PXRD patterns of a COFTAPB-DHTA, b COFTAPT-DHTA, and c COFTAPPy-DHTA film. FT-IR spectra of d COFTAPB-DHTA, e COFTAPT-DHTA, and f COFTAPPy-DHTA film. g AFM height image of COFTAPB-DHTA film. h AFM height image of COFTAPB-DHTA film after ultrasound for 3 h. i Height profile along the white line in (h)
Scanning electron microscopy (SEM) images of COF films demonstrate the continuous plane accompanied by porous morphology on the surface (Figs. 3a–c and S17–S18). In contrast, the COF powders prepared by the solvothermal method possess a uniform spherical shape with disorderly stacked blocks (Fig. 3d–f). The clear lattice fringes can be observed in high-resolution transmission electron microscopy (HR-TEM) images of COFTAPB-DHTA film, where the spacing is about 2.98 Å, corresponding to (100) facets (Fig. 3h) [33]. HR-TEM images and selected area electron diffraction (SAED) patterns of the COFTAPB-DHTA film are consistent with the crystal structure provided by PXRD results (Fig. S19) [34]. The stacking, crystallinity and grain size of COFs will seriously interfere with the transition energies required for electron transfer during the sensing process [35]. Therefore, the long-range continuous porous COF films will accelerate charge transfer and provide a solid basis for favorable sensing performance [36].

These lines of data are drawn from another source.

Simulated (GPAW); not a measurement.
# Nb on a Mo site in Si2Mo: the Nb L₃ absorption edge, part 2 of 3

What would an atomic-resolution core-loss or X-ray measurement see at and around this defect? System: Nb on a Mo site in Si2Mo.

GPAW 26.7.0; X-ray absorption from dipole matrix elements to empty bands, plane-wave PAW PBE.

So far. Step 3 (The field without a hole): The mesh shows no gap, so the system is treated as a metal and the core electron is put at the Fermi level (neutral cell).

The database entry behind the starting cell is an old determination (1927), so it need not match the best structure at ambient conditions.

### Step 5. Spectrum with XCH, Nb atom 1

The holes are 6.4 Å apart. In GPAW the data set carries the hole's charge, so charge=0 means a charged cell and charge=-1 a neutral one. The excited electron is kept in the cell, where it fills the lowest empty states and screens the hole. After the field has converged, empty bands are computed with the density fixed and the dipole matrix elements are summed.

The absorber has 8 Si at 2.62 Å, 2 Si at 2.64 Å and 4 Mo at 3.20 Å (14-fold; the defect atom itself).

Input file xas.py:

SEM images of a COFTAPB-DHTA, b COFTAPT-DHTA, and c COFTAPPy-DHTA film. SEM images of d COFTAPB-DHTA, e COFTAPT-DHTA, and f COFTAPPy-DHTA powder. g TEM, h HR-TEM and i SAED patterns of COFTAPB-DHTA
The Brunauer–Emmett–Teller (BET) measurement result of μm-level COF films is shown in Fig. S20. The nitrogen sorption isotherm exhibits a type IVb isotherm with a hysteresis loop, confirming the mesoporous character of the COFTAPB-DHTA and COFTAPT-DHTA films (Fig. S20a, b). The equilibrium model of quenched solid density functional theory (QSDFT) analyzes COFTAPB-DHTA film and yields a very narrow pore size distribution with a maximum of 2.28 nm (Fig. S20a) which agrees with the structural model in SEM and TEM images. COFTAPB-DHTA film has the largest BET surface of 1143.18 ± 38.66 m2 g−1, with a cumulative pore volume of 0.63 ± 0.05 cm3 g−1. There are two peaks in the cumulative pore size volume of COFTAPPy-DHTA film, which play an adsorption function at 2.34 and 32.23 nm, indicating the existence of a hierarchically porous structure (Fig. S20f). The alternating stacking of COFTAPPy-DHTA film layers containing heterosporous frameworks may cause an even more pore volume reduction. DHTA hydrogen bonding can prevent a nucleophilic attack during the condensation reaction, resulting in COFX-TAPB films with a controllable pore size (Figs. S20d, e and S21). In contrast, the pore size distribution of COFTAPB-BPDA and COFTAPB-PDA films without DHTA is more dispersed. COFTAPB-BPDA and COFTAPB-PDA films only have BET surface results of 666.26 ± 13.31 and 611.16 ± 6.49 m2 g−1, respectively (Fig. S21a, b).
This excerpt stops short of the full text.